So what is the atmosphere like at Miami Ink, the studio featured in the TV show that you are here to promote?

"The shop is exactly like you see it on TV. There’s not one thing that’s different now except that there are only walk in customers. Due to the success of the show we ended up getting pre-booked for a year and that was crazy so we had to cancel it all because with all the filming and all of the travelling we are doing now we could not commit to long-term bookings. We had people flying in from all over the country, all over the world in fact, and it’s not fair for people to be flying in if we were not available to tattoo them. So, rather than let anybody down, we decided to only offer a walk in service. If I make it to work that day I tattoo and that’s fine. It’s just so hectic right now."

For readers who may not have seen Miami Ink, what was the idea behind the show?

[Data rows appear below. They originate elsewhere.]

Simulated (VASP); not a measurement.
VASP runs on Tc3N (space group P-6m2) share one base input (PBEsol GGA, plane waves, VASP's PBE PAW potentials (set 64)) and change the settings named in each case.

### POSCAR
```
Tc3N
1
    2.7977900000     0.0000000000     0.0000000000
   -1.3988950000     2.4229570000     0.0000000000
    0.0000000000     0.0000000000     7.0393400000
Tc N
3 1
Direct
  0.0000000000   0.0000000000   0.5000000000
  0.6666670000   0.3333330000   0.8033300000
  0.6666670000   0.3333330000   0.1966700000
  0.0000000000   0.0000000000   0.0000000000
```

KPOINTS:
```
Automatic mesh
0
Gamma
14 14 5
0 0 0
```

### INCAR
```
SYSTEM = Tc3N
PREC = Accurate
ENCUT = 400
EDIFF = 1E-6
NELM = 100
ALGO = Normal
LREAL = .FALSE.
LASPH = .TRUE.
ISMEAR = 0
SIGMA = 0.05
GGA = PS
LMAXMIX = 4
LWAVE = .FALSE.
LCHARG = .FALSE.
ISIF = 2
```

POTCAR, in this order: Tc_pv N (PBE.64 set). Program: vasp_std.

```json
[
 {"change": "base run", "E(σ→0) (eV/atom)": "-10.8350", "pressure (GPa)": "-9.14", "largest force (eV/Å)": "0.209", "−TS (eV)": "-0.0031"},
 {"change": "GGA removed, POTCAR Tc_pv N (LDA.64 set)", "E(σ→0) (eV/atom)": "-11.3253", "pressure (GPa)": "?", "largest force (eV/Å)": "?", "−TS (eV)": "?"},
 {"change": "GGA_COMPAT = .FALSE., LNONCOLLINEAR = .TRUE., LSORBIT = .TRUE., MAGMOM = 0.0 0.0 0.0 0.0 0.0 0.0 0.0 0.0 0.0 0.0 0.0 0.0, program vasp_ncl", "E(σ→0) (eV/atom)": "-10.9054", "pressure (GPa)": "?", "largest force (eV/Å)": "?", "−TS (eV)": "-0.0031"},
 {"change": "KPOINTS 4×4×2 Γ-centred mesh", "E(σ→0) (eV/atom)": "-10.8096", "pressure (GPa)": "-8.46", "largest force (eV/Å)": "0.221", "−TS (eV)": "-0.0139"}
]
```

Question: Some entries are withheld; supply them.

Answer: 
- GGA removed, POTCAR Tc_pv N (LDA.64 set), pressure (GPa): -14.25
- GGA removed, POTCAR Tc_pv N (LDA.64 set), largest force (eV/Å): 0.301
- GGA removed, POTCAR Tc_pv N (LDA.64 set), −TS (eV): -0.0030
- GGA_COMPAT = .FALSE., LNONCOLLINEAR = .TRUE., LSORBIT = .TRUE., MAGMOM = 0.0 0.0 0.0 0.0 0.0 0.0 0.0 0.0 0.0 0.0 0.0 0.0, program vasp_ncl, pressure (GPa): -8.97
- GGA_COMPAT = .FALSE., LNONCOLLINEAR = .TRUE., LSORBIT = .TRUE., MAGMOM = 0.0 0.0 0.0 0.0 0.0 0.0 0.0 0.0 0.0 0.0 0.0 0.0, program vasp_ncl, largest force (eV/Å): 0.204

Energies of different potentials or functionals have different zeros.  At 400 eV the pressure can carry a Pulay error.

"It tends to focus on the clients and on our artwork and how the two tie in together, if there is an emotional thing going on and we tie in to what the customer has going on, it all fits together, but we don’t have much shop drama or arguments, we just go in there and tattoo. We are a fun group of guys and we have a great time. Much of the show focuses on the stories of the clients, that’s the format, so its often a little more dramatic, a little more sad than the studio might be on a daily basis, but you know tattooing is like being a bartender, people do open up to us."

As tattooists do you compete with each other?

"Not at all. What we do is to help each other. If there’s something that I’m not sure about I’ll take it to Chris or I’ll take it to Ami or to Darren and vice versa. We all work on each others sketches and we are all real friends and have been for almost fifteen years so we are not just guys who were cast to do the show."

How did the studio initially become involved in the series?

"Actually, Ami met a producer in New York in a nightclub and the guy told him that he had this idea for a tattoo show and was trying to find the right guys to do it but was not having much luck and Ami said, 'well if you want to try it with us I can put you in touch with the guys'."

So what did you hope to gain by your involvement?

"As a team we were quite scared to do it at first because we thought people might hate us for it. There is jealousy in the tattoo community but when it boils down to it if we hadn’t done it somebody else would and did, as from what I hear, there are two more shows coming out. But on the positive side we have raised the standards of tattooing. Whether people like it or not we changed the face of tattooing, and as a result, every single tattoo shop in our country has gotten busier. The day after our show airs there were queues outside the doors of all the good shops. We are doing high quality work on demand at the drop of a dime and people are now aware of what is possible. We don’t have one piece of flash in our shop, so whatever we do whether it’s tiny or a whole backpiece, it’s all from us!"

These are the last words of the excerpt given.